Majority Sees U.S. Leadership in Space as Essential – Pew Research Center

Majority Sees U.S. Leadership in Space as Essential – Pew Research Center.

The finding here, no surprise, is that Americans still want to be leaders in space, especially as China gears up to challenge the US lead at some point in the future.

The problem, of course, is that America can no longer afford that leadership if it is going to rely entirely upon government largesse, or upon a NASA that is still lurching uncertainly toward its future.

The American space program needs a rethink, one that neither hogs the effort for the government, nor dumps the burden of off-planet development onto the backs of the private sector. It is, in short, time for a new vision of space that incorporates a public-private partnership and the means to pay for the public part of that effort.

1 thought on “Majority Sees U.S. Leadership in Space as Essential – Pew Research Center

  1. The problem with Nasa can sadly be laid at the feet of Nixon, who took away all the destinations (“vision” is so liberal….) but kept all the facilities (district pork! Yum!)

    Since that moment NASA has been a collection of squabbling locations divvying up a budget. More akin to a disfunctional research institution than a peak body.

    Add to that the mil complex’s now-expert milking of the cost-plus teat (remember that although Nasa is .gov every piece of hardware they have or ever have had was made by, wait for it, the private sector…) and you steadily get less and less bang for your space buck.

    It’s now an uttely unsolvable mess. Facilities won’t be consolidated (congress won’t allow it). The usual-suspect contractors won’t reform (zero incentive). Presidents will continue to issue vote-winning direction statements with no time limits (e.g. “before the decade us out “).
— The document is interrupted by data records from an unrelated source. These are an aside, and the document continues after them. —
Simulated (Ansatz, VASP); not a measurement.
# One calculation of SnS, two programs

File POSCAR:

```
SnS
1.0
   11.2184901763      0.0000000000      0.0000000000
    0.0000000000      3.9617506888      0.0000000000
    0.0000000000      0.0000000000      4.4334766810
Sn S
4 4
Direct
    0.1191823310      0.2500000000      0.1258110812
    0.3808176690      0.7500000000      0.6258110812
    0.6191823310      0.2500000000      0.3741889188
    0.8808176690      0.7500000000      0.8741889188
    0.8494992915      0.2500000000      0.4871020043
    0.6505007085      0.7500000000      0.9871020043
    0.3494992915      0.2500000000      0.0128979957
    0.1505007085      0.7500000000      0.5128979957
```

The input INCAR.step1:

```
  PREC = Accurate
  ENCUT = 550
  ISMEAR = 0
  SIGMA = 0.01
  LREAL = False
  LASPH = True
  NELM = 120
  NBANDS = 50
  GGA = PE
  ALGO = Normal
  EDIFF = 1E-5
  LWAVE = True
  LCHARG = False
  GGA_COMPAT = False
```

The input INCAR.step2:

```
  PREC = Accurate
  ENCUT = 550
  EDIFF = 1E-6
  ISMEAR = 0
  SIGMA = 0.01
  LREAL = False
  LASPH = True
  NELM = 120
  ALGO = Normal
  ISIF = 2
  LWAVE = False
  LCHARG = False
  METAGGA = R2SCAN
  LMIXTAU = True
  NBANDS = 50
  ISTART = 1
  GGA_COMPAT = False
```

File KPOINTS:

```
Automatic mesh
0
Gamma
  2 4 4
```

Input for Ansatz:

    To respond directly to your prescription, David, “Public-private partnership” is, in short, the status quo, and a big part of what’s wrong.

    Conservatives like to criticize what they perceive as government seed funding attempting to “pick winners” — when actually its simply an investment in entrepreneurship that has a stellar record nearly everywhere of providing great returns (the few spectacular failures notwithstanding).

    The conservative alternative — those vaunted “public private partnerships” — are, by contrast, rarely more than out-and-out crony enrichment. Illustrated perfectly by Nasa and the private companies that (poorly) build its gear.